The proposed budget, which increases spending by $5.3 million, would boost annual full-time tuition from $4,870 to $5,220.

Full-time tuition at Nassau Community College is $5,102. NCC will not set its 2018-19 tuition until May.

SCCC trustees approved the spending package in a 6-1 vote, with student trustee Jerome Bost, dissenting.

Bost recalled meeting recently with fellow students. “What the increases do to students brought tears to their eyes four, five and six times,” he said.

Jason Elan, Bellone’s spokesman, said the county executive will oppose a larger county contribution. Elan said the trustees’ budget runs counter to a study last year by the administration, the legislature and the college that called for an annual 1.5 percent increase for five years.
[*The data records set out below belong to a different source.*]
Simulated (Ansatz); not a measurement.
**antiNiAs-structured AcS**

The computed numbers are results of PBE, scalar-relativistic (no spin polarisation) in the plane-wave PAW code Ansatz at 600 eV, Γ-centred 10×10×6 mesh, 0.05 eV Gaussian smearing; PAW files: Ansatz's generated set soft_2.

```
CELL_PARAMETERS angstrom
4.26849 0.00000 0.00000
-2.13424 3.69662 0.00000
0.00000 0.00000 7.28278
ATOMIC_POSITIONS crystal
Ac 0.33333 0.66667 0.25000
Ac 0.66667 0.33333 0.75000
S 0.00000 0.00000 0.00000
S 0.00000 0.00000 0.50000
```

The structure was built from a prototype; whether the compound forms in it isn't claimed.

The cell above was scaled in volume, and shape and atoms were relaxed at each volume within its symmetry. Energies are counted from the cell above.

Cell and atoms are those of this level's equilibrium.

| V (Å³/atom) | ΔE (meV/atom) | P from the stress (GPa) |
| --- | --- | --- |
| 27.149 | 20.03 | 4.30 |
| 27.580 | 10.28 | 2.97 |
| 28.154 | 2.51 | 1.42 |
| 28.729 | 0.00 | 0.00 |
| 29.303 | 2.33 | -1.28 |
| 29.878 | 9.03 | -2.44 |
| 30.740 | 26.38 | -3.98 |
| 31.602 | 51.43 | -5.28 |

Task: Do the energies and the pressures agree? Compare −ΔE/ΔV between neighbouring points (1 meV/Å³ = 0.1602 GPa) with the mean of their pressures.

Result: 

“Before asking taxpayers for more money, the board of trustees should reread the 2017 report that they helped author and agreed to for a 1.5 percent county contribution,” Elan said. Other officials said 1.5 percent was not an agreed upon level of funding.

Presiding Officer DuWayne Gregory (D-Copiague) said he has had discussions with McKay, but never made a commitment to a specific funding level.

However, “I feel a personal responsibility to keep tuition as low as possible because a lot of students are working two or three jobs so they can go to school,” said Gregory, who is running in a Democratic primary in the 2nd Congressional District against Liuba Grechen Shirley, a progressive activist.

Legis. Tom Cilmi (R-Bay Shore), minority leader, said he could not make “any hard and fast commitment.” But he said a 4 percent increase “is not an unreasonable request,” given the college’s value as an investment to “educate our residents, reduce our public assistance rolls and keep people out of jail.”

College officials say the budget gap, in part, is a result of $7 million in increases salary and health insurance costs and the need to replace $6.7 million from the college’s reserve fund.

SCCC also is projecting a 1.2 percent drop in enrollment, which will reduce tuition and state aid revenues by $2.6 million.

To narrow the gap, college officials plan to take only $2.5 million from the college’s $22.5 million reserve funding in the coming year. A $350 tuition hike would raise $7 million, and the proposed extra county funding would generate $1.6 million, officials. New and higher fees would bring in more than $1 million.

College officials also say the college has achieved savings by postponing plans to start a new dental hygiene program, cutting back on equipment and supply purchases and leaving vacancies open for longer periods.